Just to throw more use cases into the mix, here’s a list of random stuff that I pulled from an old email on a related topic (emitting C code for targeting low-resource DSP’s):
Also, thinking of C generation as a general building block that will be reused in many places, one might want to consider such things as:
generating #include statements
putting #ifdef’s around regions of code
using some opaque datatype (such as an “Status” data type) as a return value of a function, and all you know is the name of the data type, not its actual ABI layout (which might even be highly target dependent or only known internally to the compiler, such as jmp_buf or ucontext_t). Maybe all you’re trying to do is emit a series of function calls like
CHECK_OK(Foo(...)); CHECK_OK(Bar(...)) and you don’t care about the layout of Status (e.g. you are coming from a dialect where there is no layout).
using the symbols
stdout, which can be defined in many different ways, one of which is as a macro.
generating inline asm blobs (e.g. this might be a building block for generating Ruy kernels)
generating weird target-specific attributes on the functions (e.g. “on this one platform, I need to output
__attribute__((address(0x1234))) on each global variable instead of using a linker script”)
generating a header just containing some structs, typedefs, and function declarations (and an include guard, of course) to accompany some other generated file.
generating C++ code instead of C
While for this patch the approach doesn’t matter much, some of these use cases could lend themselves one way or the other. Would like to know more about how we expect this to evolve and what the goals are.
Also, one of the key things that folks will want to do with this is to emit arithmetic expressions. Would like to see how that layers into this code. I guess we could emit things like
std.addi as a call, and then somehow have a
std.addi function (or rather functions, since it could operate on i64 or i32 or i16 or i8).

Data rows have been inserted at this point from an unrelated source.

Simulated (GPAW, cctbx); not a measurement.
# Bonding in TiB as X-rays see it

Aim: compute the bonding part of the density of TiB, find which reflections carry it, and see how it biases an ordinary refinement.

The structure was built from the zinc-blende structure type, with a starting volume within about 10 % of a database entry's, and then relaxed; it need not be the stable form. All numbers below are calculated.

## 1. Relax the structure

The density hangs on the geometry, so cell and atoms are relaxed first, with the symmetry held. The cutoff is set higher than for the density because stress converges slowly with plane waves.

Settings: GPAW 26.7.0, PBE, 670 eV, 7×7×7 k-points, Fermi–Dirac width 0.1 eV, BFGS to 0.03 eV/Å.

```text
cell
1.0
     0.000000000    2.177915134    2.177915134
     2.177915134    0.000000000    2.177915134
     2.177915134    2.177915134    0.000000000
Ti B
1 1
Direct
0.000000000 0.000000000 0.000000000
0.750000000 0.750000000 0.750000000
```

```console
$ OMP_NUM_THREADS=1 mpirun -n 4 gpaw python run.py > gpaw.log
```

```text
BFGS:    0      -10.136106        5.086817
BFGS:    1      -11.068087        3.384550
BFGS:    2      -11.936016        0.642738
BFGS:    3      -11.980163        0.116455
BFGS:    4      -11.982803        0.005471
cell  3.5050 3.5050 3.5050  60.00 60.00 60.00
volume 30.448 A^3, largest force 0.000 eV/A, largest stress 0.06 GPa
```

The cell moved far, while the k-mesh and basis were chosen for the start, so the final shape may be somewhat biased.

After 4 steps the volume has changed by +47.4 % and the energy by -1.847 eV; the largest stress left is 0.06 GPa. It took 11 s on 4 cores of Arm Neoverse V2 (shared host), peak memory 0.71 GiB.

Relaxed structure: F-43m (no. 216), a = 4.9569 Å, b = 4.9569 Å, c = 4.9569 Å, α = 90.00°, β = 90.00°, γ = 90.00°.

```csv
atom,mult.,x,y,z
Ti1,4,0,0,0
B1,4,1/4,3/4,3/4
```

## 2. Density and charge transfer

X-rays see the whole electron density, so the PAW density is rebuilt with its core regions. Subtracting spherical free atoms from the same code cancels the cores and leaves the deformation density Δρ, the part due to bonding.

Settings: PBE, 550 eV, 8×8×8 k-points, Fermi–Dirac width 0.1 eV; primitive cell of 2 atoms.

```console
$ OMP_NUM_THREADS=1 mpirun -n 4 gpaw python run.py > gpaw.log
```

Based on my experience writing TCIE (my Tiny C Inference Engine that I believe Jacque talked about in some talk at some conference; Jacques is there a link for interested folks?), I actually believe that the C emission process actually has two totally distinct subproblems:
- emitting “structural” code like function declarations,
#include's, structs, typedefs, etc.
a. for this, we need lots of flexibility because let’s be honest the use cases just get weird (as I described above). Errors here are mainly going to result in syntax errors at the C++ compiler level, so string munging is not a worry. Yeah, it might be annoying, but won’t result in miscompiles.
- emitting the “bodies of functions”.
a. For this, the key difficulty is general and correct program emission, rather than pure syntactic concerns. That is, if I say I want an i16 add with unsigned wrapping, the code emitter better make sure that it uses the right datatypes in the emitted C to make that the numbers come out right, and this is fairly tricky to do with a purely syntactic approach. You also want to make sure that control flow is handled in a fully general and correct way, and that there are appropriate hooks for defining how an MLIR type (like
tensor) should be materialized at the C/C++ level.
For 1., the visitor approach to me seems like the clear winner.
For 2. the benefits of a proper “C dialect” start to become more pronounced. For example, to properly emit an i16 add with unsigned wrap we would need to cast to
uint16_t to make sure that the C “+” operator does the right thing. Using a dialect formalizes the notion of what we know we can safely emit. For example, we can say that we can only emit
i64. On the other hand, we could handle this by defining a legalization target with dynamically legal
std.addi. Regardless of whether we use a visitor approach or a “C dialect” here, I think the critical thing is defining a legalization target that people can lower to programmatically.
Another way of approaching this is to just opaque std.addi as a C call to a function
std_addi. But that’s actually not so simple since you would need a side channel to emit the corresponding function declarations for every possible bit width. That seems to entail a grossness that my intuition says just won’t scale.